World's Highest Density Optical Fiber with Deployable Reliability
A glass diameter of less than 250 µm makes it possible to ensure that optical fiber has sufficient reliability (i.e. bendable fiber that does not break). Accommodating 114 channels in one optical fiber enables us to transfer thousands of HDTV videos per second. The achievement indicates the reality of ultra-large capacity optical fiber that can handle a Peta- to Exa-bit transmission capacity.
This remarkable achievement was reported in March as a postdeadline paper at the Optical Fiber Communication Conference and Exposition (OFC 2016), the largest conference on optical communication in North America, which was held in Anaheim, California, USA.
This work was partially based on work commissioned by the National Institute of Information and Communications Technology (NICT).
Recent figures released by the Ministry of Internal Affairs and Communications indicate that the data transmission capacity in Japan exceeded 2.5 Tera-bits per second (Tera = 1012) in November 2013. This trend will require a data capacity of 100 Tera-bits per second by the late 2020s. It is also expected that the capacity crunch facing existing optical fiber, which has one optical path (core) supporting one kind of optical signal (mode), may be reached at the same time. This background means we must install additional optical fibers in the 2020s. However, the maximum number of optical fibers that can be stored in one optical fiber cable is limited. We will also need to construct additional optical wiring infrastructure underground and in buildings, if there is insufficient space in the existing infrastructure.

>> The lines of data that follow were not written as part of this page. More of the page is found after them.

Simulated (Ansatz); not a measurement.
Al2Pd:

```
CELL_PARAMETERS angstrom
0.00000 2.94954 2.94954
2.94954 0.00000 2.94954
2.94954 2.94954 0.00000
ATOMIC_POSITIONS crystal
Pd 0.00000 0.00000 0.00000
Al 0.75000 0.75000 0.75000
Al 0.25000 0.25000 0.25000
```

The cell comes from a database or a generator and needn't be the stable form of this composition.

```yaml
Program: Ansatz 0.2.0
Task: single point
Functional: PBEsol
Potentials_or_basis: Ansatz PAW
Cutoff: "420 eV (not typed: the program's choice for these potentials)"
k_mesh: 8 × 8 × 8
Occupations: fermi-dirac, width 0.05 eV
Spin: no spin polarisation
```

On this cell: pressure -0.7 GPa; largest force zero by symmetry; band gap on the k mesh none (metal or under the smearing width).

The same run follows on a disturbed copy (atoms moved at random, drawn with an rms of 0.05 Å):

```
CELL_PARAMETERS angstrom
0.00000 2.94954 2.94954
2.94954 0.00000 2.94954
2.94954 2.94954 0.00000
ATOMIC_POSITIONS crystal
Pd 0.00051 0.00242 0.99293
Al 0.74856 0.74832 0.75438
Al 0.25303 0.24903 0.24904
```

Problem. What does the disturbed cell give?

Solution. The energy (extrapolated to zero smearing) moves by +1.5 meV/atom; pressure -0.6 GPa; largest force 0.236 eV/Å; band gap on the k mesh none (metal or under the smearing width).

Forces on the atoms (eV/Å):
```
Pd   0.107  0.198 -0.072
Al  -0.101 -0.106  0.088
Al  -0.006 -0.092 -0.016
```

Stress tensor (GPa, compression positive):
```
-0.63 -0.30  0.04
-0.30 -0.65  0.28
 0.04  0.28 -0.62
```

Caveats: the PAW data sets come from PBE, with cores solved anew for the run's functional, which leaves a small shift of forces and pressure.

To address these concerns, worldwide research has been under way on new optical fiber that uses space multiplexing technology. For example, multi-core optical fiber accommodates many cores in one optical fiber, and multi-mode optical fiber supports many modes in one core. However, it is difficult to obtain more than 50 communication paths (channels) using one core or mode multiplexing because of the limit to the glass diameter or the controllability of the refractive index profile*4. With this as the background, NTT, Fujikura and Hokkaido University (Laboratory of Information Communication Photonics) combined their expertise to realize an optical fiber with more than 100 channels while maintaining a deployable glass diameter by considering the best mix of core- and mode-multiplexing.